HPE Ezmeral Data Fabric on Kubernetes
The following terms are used when discussing HPE Ezmeral Data Fabric in a Kubernetes environment on HPE Ezmeral Runtime Enterprise. This list is intended to basic information to a user who is unfamiliar with HPE Ezmeral Data Fabric storage.
- HPE Ezmeral Data Fabric: A general purpose data store and file system that scales to support data-driven analytics, ML, and AI applications. HPE Ezmeral Data Fabric provides file store and NoSQL database (HBase API for binary and JSON) to move data in and out of the cloud, and provides event streams for streaming applications.
- HPE Ezmeral Data Fabric on Bare Metal: The name of the implementation of HPE Ezmeral Data Fabric on physical or virtual machines.
- HPE Ezmeral Data Fabric on Kubernetes: The name of the implementation of HPE Ezmeral Data Fabric in a Kubernetes cluster running in HPE Ezmeral Runtime Enterprise.
- Data Fabric: This is the short form of the term HPE Ezmeral Data Fabric. The term is often used when the type of implementation is not relevant to the concept or task.
- Embedded Data Fabric: This is a legacy option, and not supported on HPE Ezmeral Runtime Enterprise 5.5.0 or later releases.
- Data Fabric cluster: This is a Kubernetes cluster that is used for HPE Ezmeral Data Fabric storage. A Data Fabric cluster is a Custom Resource in Kubernetes that is supported by operators in HPE Ezmeral Runtime Enterprise.
- Node: A node is a Kubernetes host that has been added to an HPE Ezmeral Runtime Enterprise cluster.

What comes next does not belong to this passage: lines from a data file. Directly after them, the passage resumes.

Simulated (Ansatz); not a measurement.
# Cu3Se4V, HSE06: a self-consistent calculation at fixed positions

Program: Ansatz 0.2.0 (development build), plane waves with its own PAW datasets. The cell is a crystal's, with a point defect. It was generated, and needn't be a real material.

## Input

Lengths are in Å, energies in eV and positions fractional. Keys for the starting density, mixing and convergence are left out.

- Data Fabric CR: This typically refers
to the Custom Resource specification for a Data Fabric cluster that is supported by an
HPE Ezmeral Runtime Enterprise
dataplatform
operator. It specifies each type of pod that the cluster would comprise. The per-pod specification may include CPU, memory, disk, and port requirements. Together with node labels and annotations, the Data Fabric CR influences the placement and scheduling of cluster pods by Kubernetes. HPE Ezmeral Runtime Enterprise creates and applies the Data Fabric CR when creating the first Data Fabric cluster. The Data Fabric CR may be subsequently patched/modified when expanding the cluster, or by a user with suitable privileges. - Core Pods: These are the pods that are specified in the
/spec/core
path of a Data Fabric CR. Some examples of core pods in a Data Fabric cluster incude CLDB, Zookeeper, MFS, and admincli pods. - Services: These are generally the pods specified in the /spec/coreservices and /spec/monitoring paths of a Data Fabric CR. Some examples of service pods in a Data Fabric cluster include MCS (HPE Ezmeral Data Fabric Control System), Kibana, and Grafana. Any non-CLDB, non-ZK, and non-MFS pod may also be referred to as a service pod.